Thursday, March 12, 2015

`The Pilgrim Steps of Spring'

This winter, Houston has come to resemble Seattle – not in the latter’s smug unfriendliness, but in its gray sameness and absence of sunlight. I remember David Myers chiding me for agreeing to live in Seattle, that most self-righteous of cities. He was right, and I’ve mended my ways. In Houston, Daylight Saving Time hasn’t helped. I leave for work in the dark and come home most nights in the dark. What has come back to me is a Northerner’s sense of earning the right to spring’s return. Character-building is built into the cycle of the seasons. Only the stalwart shall know spring. In Houston, solstice and equinox are permeable membranes. The seasons customarily blur. Here is Sonnet VI by Robert Bridges from his sonnet sequence The Growth of Love (1876): 

“While yet we wait for spring, and from the dry
And blackening east that so embitters March,
Well-housed must watch grey fields and meadows parch,
And driven dust and withering snowflake fly;
Already in glimpses of the tarnish’d sky
The sun is warm and beckons to the larch,
And where the covert hazels interarch
Their tassell’d twigs, fair beds of primrose lie.
Beneath the crisp and wintry carpet hid
A million buds but stay their blossoming;
And trustful birds have built their nests amid
The shuddering boughs, and only wait to sing
Till one soft shower from the south shall bid,
And hither tempt the pilgrim steps of spring.” 
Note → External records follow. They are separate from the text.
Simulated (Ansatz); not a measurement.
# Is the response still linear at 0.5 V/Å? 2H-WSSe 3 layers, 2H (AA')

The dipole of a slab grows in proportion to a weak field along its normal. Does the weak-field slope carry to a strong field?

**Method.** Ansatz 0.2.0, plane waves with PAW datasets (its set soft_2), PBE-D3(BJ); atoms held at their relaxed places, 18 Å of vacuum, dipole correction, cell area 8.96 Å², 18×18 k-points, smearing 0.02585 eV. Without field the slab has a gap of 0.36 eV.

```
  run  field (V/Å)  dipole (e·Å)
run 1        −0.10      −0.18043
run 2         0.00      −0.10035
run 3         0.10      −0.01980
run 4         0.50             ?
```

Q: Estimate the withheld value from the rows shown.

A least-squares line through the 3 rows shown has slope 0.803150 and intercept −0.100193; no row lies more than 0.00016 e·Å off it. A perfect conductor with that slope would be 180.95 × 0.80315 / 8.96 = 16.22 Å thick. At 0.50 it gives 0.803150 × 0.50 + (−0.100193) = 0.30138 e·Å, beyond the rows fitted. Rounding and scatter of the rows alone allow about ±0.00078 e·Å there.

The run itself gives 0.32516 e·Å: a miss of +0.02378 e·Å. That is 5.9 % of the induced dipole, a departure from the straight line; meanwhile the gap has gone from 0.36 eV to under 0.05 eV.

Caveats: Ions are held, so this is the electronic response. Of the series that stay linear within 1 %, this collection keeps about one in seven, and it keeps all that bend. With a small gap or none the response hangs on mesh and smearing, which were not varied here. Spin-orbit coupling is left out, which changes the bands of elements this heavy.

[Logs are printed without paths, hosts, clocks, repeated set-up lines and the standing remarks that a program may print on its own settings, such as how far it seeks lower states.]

The final line recalls Chaucer – the turning of the seasons as a sort of pilgrimage. In a letter to the poet and novelist Henry Newbolt written on April 30, 1922, Bridges says: “Is there any chance of you paying us another visit? We should enjoy it much, and this is a good time of year. If the wind should get warmer there will be a wonderful spring.”

1 comment:

Chuck Kelly said...

I'm a native, so spring isn't nearly as delightful to me. It's just a quick warm up for summer's blow torch.

Fall is a much more pleasant season. It's a welcomed transition into winter, which on the Texas Gulf Coast is relatively mild, but still a change from the scorching sun.